✔ 最佳答案
Uhh no actually. Which is why the death sentence usually reads "You are to hang by the neck until dead."
There have been some great old stories written with that plot device in mind, most notably, the quaint old French custom, if you were sentenced to die at the Guillotine, but your EXECUTIONER died the day you were to be excuted, all prisoners scheduled to die that day got to go free. There was a great old TV show in the States which used this as its plot for one episode, Thrilleror an old Twilight Zone, I forget which.

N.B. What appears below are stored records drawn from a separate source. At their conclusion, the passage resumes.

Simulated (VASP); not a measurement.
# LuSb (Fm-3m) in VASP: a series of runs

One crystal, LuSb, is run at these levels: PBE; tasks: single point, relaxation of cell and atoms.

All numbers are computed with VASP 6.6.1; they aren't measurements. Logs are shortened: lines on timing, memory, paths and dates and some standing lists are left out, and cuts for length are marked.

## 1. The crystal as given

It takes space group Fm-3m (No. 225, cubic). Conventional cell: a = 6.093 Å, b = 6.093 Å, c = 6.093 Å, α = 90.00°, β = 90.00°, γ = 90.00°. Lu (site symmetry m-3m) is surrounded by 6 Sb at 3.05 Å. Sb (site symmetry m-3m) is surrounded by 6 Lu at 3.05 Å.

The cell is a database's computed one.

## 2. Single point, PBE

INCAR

A vile murderer who's nonetheless a real charmer with the ladies is sentenced to die by the Guillotine. The killer's girlfriend cozies up to the executioner, a lonely single guy, poisons him, then sends him out to do his job, as the killer doesn't go free if the executioner dies at home, and of course it has to be natural causes, otherwise excutioners would be dropping left and right. The rest of the episode flips back and forth between prepping the killer to meet his fate and the executioner's agonizing walk thru Paris, trying to do his job. JUST as he reaches the Guillotine, and reaches for the wood bar which releases the blade, he dies. The Killer screams, "He's dead!! Im free! Free, do you hear?? BAH aha ahhah!!" A doctor, there to take the killer's executed body away, raises the executioners arm to take his pulse. Finding none, he lets go of the arm.... which falls onto the wood bar and releases the blade. THUNK. The executioner did his duty after all.
But no the answer to your question is, a death sentence by hanging is not a lottery. You are left in the noose until you are dead. And sometimes, just left there. Remember the pirate warning Johnny Depp sees hanging from the rocks in the first Pirates of the Caribbean?
And to the guy above me, but if the guy is legally dead, he has no legal rights anymore. He's dead. Someone could walk up and chop his head off at a later date and the most he could be charged with is "desecration of a corpse". He could be beaten, shot, burned alive, etc. No thanks leave me dead please.
參考: I first read about the TV show in Stephen King's "Danse Macabre".